Subtitled My Father, Abe Saffron GENTLE SATAN is the story of Alan Saffron - the son of Sydney's "Mr Sin" from the '60s and '70s. The book does promise to tell some tales of his notorious father, and whilst there is some skirting around the subject, it is probably most notable for what it doesn't, rather than what it does tell.
It's obviously not easy being the son of a notorious, flamboyant, controlling and overwhelming man. It's also obviously not easy being the wife of an openly unfaithful, controlling and overwhelming man. But at the heart of this book there's something really odd going on. On one hand Abe Saffron, would have seemed to be a cruel individual. His open humiliation of his wife and his son seems to have been vicious and quite cold. On the other hand there's a wife who won't leave him under any circumstances, who ties his shoelaces and brushes his hair for him - staying because of love and faithfulness. A son who can't separate himself from his father despite a series of attempts - working for a wage when Abe wanted him counting the money, heading for America to get away from the control. But under the protestations of the author's desire to keep away there is the money - Abe Saffron had a lot of it and he used it well to control his family, his businesses, his corrupt contacts - he used it to shore up his position.

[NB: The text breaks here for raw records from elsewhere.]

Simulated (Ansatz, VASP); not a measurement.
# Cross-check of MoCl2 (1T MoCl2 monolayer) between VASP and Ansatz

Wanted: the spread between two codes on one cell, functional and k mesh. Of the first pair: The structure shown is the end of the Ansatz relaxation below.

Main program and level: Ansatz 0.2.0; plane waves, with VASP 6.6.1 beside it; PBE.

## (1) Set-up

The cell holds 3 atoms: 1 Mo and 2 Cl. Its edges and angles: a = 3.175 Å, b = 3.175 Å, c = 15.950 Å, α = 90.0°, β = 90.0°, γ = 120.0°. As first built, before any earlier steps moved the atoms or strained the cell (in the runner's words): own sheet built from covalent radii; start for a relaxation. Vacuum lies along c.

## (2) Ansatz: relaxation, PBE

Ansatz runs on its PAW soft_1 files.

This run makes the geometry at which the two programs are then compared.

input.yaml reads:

Mindful that this is the story of somebody's life - told by that person, it's an unpleasant feeling to have to say that the book was an unrewarding / uninteresting read. There's something slightly offputting about the tone, the understandable sides being taken, both of which not being confidently supported by the actions being described. The book is told from a very personal point of view, but, for the non-involved reader, there are too many elements which don't come across as clear cut as the author obviously sees things. Having said that, it's not the story of Abe Saffron - it's the story of Abe's son. Whilst there are oblique references to highly illegal and irregular activities on the part of his father and there is a coy explanation of why threats to name names were dodged when the book was published; the book never does more than skirt close to the deep water of Abe Saffron, staying mostly in the shallows of Alan's own life. One thing that can be gleaned is an ambiguous understanding of the author's relationship with his own father - a desperate desire to get away / a willingness to accept the financial support / to seek the personal affirmation.
Perhaps that's the story of the whole book and the hint as to what Abe Saffron's legacy within his family was.